People are also paying off their debts. People have paid off £7 billion worth of debts from their credit cards from April to June and another £4.8 billion on other loans. So we have become a bit of a nation of accidental savers.
What do you do if you have extra money?
1. Save it.
I want to share with you an analogy that I call the fridge-freezer-larder. It’s something that I’ve used for years and years, even when I worked at the bank, I used to use this analogy. It’s very simply;
- Are you saving for something that you need instant access to i.e. things that go in your fridge, like your eggs and your vegetables and your milk. Things that you would probably use every single day.
- Are you saving towards something that you might need occasional access to, maybe like your tins of beans or your herbs and spices in the larder or your cupboards.
- Or are you saving for your future self? This is like your freezer. This is money where you don’t necessarily need to have instant access daily access. You might even not need access for the foreseeable future.
I just want to touch upon this. I sat down last night with my laptop thinking. We are considering sending the kids to a little private school around the corner and a few years time. We’re not decided on it yet, but we just wanted to get into the habit of saving and putting that money aside now so that we could see how that would affect our lifestyle and just our savings habits. I think it’s a really good idea to start getting into the habit before it actually happens.
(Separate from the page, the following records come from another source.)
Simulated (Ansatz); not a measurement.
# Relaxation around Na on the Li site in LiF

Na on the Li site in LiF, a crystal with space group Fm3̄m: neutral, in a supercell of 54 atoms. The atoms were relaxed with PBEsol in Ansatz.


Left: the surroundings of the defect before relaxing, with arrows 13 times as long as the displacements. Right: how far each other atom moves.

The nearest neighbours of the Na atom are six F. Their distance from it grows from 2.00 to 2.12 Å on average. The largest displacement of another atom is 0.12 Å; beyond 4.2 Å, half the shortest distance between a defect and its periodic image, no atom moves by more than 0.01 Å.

I was looking at my account last night thinking, I’ve got a few months worth of school fees saved there, and I didn’t want to keep it in the account that it’s in. I was thinking of the fridge-freezer-larder approach.
- Do I need instant access to it? No.
- Do I need to have occasional access? No, not really.
- Do I need to have access in the future? Yes.
I’m thinking probably five to eight years away because we’ve got enough money in other savings accounts to pay for their first few years if we wanted to.
So I was thinking, okay so where can I put that? I came up with a decision that I would put some of it in investments and some of it into my larder pots. This could be things like fixed term bonds, regular saver accounts, things that you don’t necessarily need to have instant access to. Instant access are things like your bank account or an instant access savings account, things that you can access daily.
It’s always worth just checking the terms of conditions of these accounts because some accounts you have to give notice on if you want to access them, particularly if they are the occasional access accounts. If you’re going to be stockpiling your investment pots or your freezers (click for jargon busting!), then there’s lots of things to consider from an investment perspective.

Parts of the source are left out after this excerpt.